Don't be a Victim: Equifax Data Breach - WTOC-TV: Savannah, Beaufort, SC, News, Weather & Sports

Don't be a Victim: Equifax Data Breach

(Source: WTOC) (Source: WTOC)
SAVANNAH, GA (WTOC) -

It’s being called the worst hack of personal data in U.S. History. In this week’s “Don’t be a Victim” report, we look at what you need to do now to protect your credit in the wake of the Equifax breach. Hopefully, you have visited https://www.equifax.com/personal/ to see if you are impacted.

Hackers now have their hands on the personal info of an estimated 143 million Americans, including names, social security numbers, birth dates, possibly even driver’s license information. Even if you are not on the list, many security experts are saying it's best to be on the safe side. 

“Freeze your credit. Make sure that you are periodically checking your credit report. Make sure that you are looking for things suspicious in your credit history,” says Brandon McCrillis, CEO of Rendition Infosec, a cybersecurity company in Augusta.

The most effective method is to freeze your credit. This will cost you money and inconvenience, but it will prevent anyone from establishing new credit accounts in your name. It does cost a small fee generally to do this. You will need to call or go online to do so.

Equifax 1.800.349.9960

https://www.freeze.equifax.com/Freeze/jsp/SFF_PersonalIDInfo.jsp

Experian 1.888.397.3742

http://www.experian.com/

TransUnion 1.888.909.8872

https://www.transunion.com/equifax-data-breach-faqs

If you don’t want to freeze your credit, you can place a 90-day fraud alert. This tells potential creditors to verify your identity before issuing credit in your name. You can monitor your own credit. If you haven’t assessed credit reports in the past year, do so now. Stay vigilant by checking credit card statements or signing up for alerts about credit transactions. Here’s more helpful information about the steps you can take from Georgia’s Own Credit Union.

Another thing to remember is that Equifax will not call you about this, so be on the lookout for scammers who are already trying to take advantage.

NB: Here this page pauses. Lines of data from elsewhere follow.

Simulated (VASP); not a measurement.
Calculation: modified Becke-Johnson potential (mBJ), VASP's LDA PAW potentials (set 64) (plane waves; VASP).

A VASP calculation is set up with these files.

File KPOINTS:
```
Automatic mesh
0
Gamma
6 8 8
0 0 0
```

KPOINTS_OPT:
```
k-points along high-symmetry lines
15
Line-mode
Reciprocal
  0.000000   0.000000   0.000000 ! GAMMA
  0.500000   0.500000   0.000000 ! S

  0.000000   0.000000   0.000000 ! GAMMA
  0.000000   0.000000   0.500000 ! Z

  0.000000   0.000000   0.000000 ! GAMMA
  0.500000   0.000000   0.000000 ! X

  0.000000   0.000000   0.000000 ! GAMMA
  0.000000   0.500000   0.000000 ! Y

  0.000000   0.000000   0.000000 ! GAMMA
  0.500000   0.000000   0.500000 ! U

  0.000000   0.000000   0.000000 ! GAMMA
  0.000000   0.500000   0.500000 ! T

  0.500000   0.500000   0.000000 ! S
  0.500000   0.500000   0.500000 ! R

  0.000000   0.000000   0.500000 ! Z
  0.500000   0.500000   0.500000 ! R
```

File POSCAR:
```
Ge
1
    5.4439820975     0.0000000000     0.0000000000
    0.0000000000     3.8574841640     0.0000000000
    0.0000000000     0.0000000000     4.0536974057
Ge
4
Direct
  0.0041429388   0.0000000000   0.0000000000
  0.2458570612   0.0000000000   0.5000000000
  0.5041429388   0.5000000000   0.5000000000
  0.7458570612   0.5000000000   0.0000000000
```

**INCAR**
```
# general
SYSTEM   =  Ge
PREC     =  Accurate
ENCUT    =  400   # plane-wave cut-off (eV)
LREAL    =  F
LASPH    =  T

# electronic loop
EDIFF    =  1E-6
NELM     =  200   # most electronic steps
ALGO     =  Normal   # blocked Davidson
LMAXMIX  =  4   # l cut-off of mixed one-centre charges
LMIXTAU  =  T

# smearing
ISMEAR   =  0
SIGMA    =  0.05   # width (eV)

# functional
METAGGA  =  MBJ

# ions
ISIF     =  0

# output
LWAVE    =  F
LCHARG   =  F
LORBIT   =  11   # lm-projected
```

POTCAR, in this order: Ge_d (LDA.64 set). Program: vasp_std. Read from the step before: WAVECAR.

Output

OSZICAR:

“Consumers need to be extra vigilant when they get cold called or receive e-mails pertaining to being from related to this Equifax security breach. If someone is asking for your personal information, do not give it,” warns Carrie Grube Lybarker with South Carolina Department of Consumer Affairs. Get more information from their page here."

It’s also important to remember that this risk is not going to go away. If someone has your personal information, they could still use it years down the line. It may be worth it to pay an identity theft monitoring service that you can trust.